@dbsci I don’t know if you’ve test this image on dgx cluster, but the biggest issue for me is nccl version (tbh, i don’t know how to setup nccl correctly), but here is the version
"com.nvidia.nccl.version": "2.29.stable.20260109",
The previous build nccl is “2.29.3” (which works for me so far)
I don’t know what is the change? can you confirm? Thanks.
My previous builds were on a custom pytorch 2.10 base image that I built to work around a bunch of limitations at the time. However, that’s old now – I wanted to use at least pytorch 2.11 release version – so I was trying to use NVIDIA’s pytorch as a base and do sglang on top – but that didn’t turn out well.
So yeah, I previously built NCCL. I’m going to end up reworking sglang to use same NCCL as eugr’s vllm to also include mesh topology support, but I haven’t done it yet.
Still experimental, but I’ve released an updated version:
scitrera/dgx-spark-sglang:0.5.10
- upstream sglang v0.5.10
- pytorch 2.11
- patched NCCL to support mesh topology (same version being used in @eugr’s spark-vllm-docker)
- flashinfer v0.6.7.post3
- transformers v5.5.3 (EDIT: updated to 5.5.3 to catch latest gemma4 patches)
Still experimental (still), but I’ve released an updated version:
scitrera/dgx-spark-sglang:0.5.11
- upstream sglang v0.5.11
- pytorch 2.11
- patched NCCL to support mesh topology (same version being used in @eugr’s spark-vllm-docker)
- flashinfer v0.6.10
- transformers v5.8.0
Thank you for this, I know that the main struggle is making sglang work on the nvidia spark machines, but, did you find cases where sglang works faster/better than vllm on these devices?
Thank you for the good work! It runs well for me. I am going to use it the replace the original 0.5.9 (dev2).
Unfortunately the answer to that is constantly changing. Historically, I’ve found that prefix caching performance was better with sglang, but I haven’t properly benchmarked any direct comparisons lately. Also historically, sglang was further along with MTP support, but I feel like that’s been changing lately. I’ve basically found that I end up bouncing between sglang and vllm depending on the model and situation.

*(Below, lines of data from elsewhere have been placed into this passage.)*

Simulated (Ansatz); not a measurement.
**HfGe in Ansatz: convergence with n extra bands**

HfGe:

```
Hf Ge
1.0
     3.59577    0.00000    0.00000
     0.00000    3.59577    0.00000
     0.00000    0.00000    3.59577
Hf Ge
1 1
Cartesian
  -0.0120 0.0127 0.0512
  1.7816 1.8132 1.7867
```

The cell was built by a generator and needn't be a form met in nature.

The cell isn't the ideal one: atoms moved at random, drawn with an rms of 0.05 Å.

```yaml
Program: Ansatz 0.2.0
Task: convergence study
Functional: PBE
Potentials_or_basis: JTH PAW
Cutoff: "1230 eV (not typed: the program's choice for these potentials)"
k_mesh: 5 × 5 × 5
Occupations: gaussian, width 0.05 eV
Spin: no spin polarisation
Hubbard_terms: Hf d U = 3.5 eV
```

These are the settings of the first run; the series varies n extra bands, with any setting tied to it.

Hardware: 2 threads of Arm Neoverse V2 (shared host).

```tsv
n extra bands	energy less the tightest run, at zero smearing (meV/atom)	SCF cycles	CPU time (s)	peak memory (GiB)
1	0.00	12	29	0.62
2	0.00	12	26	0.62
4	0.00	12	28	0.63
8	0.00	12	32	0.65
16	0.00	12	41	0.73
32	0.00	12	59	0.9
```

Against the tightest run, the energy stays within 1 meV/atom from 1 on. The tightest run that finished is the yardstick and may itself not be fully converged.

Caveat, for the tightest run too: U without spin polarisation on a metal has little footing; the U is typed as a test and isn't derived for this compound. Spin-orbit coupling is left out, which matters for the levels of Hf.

Semi-related: sparkrun technically has capacity for generating commands (not requiring user to provide it as part of the recipe). That hasn’t gotten much use and fell out of date, so I probably need to do some updating there, but I bring it up because some of the original idea with sparkrun was that you could not include the “command” in the recipe and then switching between vllm and sglang was easier because sparkrun would translate the CLI args for you, so you could just give a CLI option to switch to sglang or vllm and the rest of the setup could be preserved to allow for quick attempts back and forth. Unfortunately, since nobody uses that functionality really, it probably need some updating, but that can be addressed soon if there is actually demand.
You’re welcome. I’m glad you finally have a worthy replacement for 0.5.9dev2. That’s relatively old at this point!